Today’s workforce has been mobilized – literally. More and more users are accessing the company network through smart phones, tablets and laptops, and in many cases those devices have completely replaced the traditional desktop PC. Whether personally owned (BYOD), stipend-funded or company-issued, all those devices are constantly moving around to different physical locations and logging onto different networks. That presents a management challenge for IT departments, but you don’t have to throw up your hands and admit defeat; there are steps you can take to regain control.
The first step is to develop policies governing the use of mobile devices on the network. These policies should take into account whether the devices are purchased and owned fully by employees at their discretion, bought with a stipend provided by the company specifically for such purchase, or bought and issued to employees by the company.
From the IT standpoint, it might not seem to make much difference. Regardless of ownership, you want the same degree of security and control to protect the network from breaches. From the device user’s standpoint, however, there will be more acceptance of restrictions on company-purchased (or supplemented) devices than on those they paid for themselves.
Allowing BYOD (Bring Your Own Device) doesn’t mean you have to allow any and every device on the market to connect to your network. Your policy can list specific mobile operating systems (and versions) and/or specific device models that are acceptable. Limiting the number can make it easier to support and control the use of the devices on your network. However, this means policies will need to be updated often, as new devices and operating system updates are released and become popular.
Your policies should address whether and how employees are permitted to store company-owned data (company email, documents, spreadsheets and other files) on their mobile devices. Best security practice would be to require strong encryption of any such data. Be specific. Define approved encryption methods. Full disk encryption can be required for laptops. Phones should be protected by a PIN or passphrase, and data stored on smart phones should be encrypted, whether stored in the internal memory or on a microSD card. You should set complexity standards for passphrases.
Policies also need to address theft or loss of devices used for accessing company networks. Employees should be required to report the loss immediately, and devices should be required to have remote wipe technology enabled. The policy that users sign should explicitly state that by signing, they agree to have the device wiped if it is lost or stolen or if they leave the company.
Don’t forget to include mobile storage devices as well as mobile computing devices in your policies. External USB drives, flash card readers, portable CD and DVD drives can all be used to store company-owned information and should be subject to the same restrictions (approval required, encryption required).
Once policies are in place, you need a way to enforce them. That logically begins with a means to identify and keep a record of all of the mobile devices being used by members of your workforce. You might think of an “inventory” as including only the property of the company, but in order to properly manage the devices in your workforce, you need to know what, where and with whom they are. Because it’s not possible, in a medium-to-large organization, to physically inventory all the devices, you need software to identify MAC addresses, device types, user names, operating system information, and even – with current location technologies built into most mobile devices – the physical whereabouts of the devices. Some Mobile Device Management (MDM) systems are able to detect when devices go missing, based on automatic check-in messages, and they can log user activity. The more automated the enrollment process is, the easier it makes things for both IT and the end users.

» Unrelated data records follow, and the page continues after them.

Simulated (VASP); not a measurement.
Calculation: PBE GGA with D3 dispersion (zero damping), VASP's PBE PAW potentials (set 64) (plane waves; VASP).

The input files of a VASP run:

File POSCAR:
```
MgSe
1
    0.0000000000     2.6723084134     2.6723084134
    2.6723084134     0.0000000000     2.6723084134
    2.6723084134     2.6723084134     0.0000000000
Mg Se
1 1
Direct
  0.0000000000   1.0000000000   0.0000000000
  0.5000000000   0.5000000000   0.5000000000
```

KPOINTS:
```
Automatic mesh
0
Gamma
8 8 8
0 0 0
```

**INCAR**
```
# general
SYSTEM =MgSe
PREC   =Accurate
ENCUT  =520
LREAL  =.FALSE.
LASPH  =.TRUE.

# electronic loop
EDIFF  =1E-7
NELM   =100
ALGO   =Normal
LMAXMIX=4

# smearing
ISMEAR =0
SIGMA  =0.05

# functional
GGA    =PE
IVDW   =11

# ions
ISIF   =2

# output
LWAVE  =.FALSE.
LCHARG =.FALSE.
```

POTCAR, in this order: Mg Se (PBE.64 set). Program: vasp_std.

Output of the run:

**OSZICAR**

MDM software can also enforce your policies regarding approved OS/device types, by denying access to devices that don’t meet the criteria. Another option, particularly useful for contractors and other temporary personnel who need some access, is to redirect those unapproved or unenrolled devices to a guest network or otherwise restrict them so they don’t have access to any of the resources on the LAN but are able to access the Internet.
Another solution for devices that don’t meet your standards (such as those that don’t use/support encryption), if their users need to access corporate resources, would be to install a virtual desktop application with which they could connect to a secure system in order to access the LAN.
Finally, in developing and implementing your mobile policies, be sure to check into any legal ramifications. Privacy laws in some countries may restrict employers’ right to access employees’ personal data on their devices.
The mobile computing trend that has taken the business world by storm makes it much more complicated for IT departments to maintain control, but the convenience it offers for users and the potential increase in productivity for the company make it worth the effort.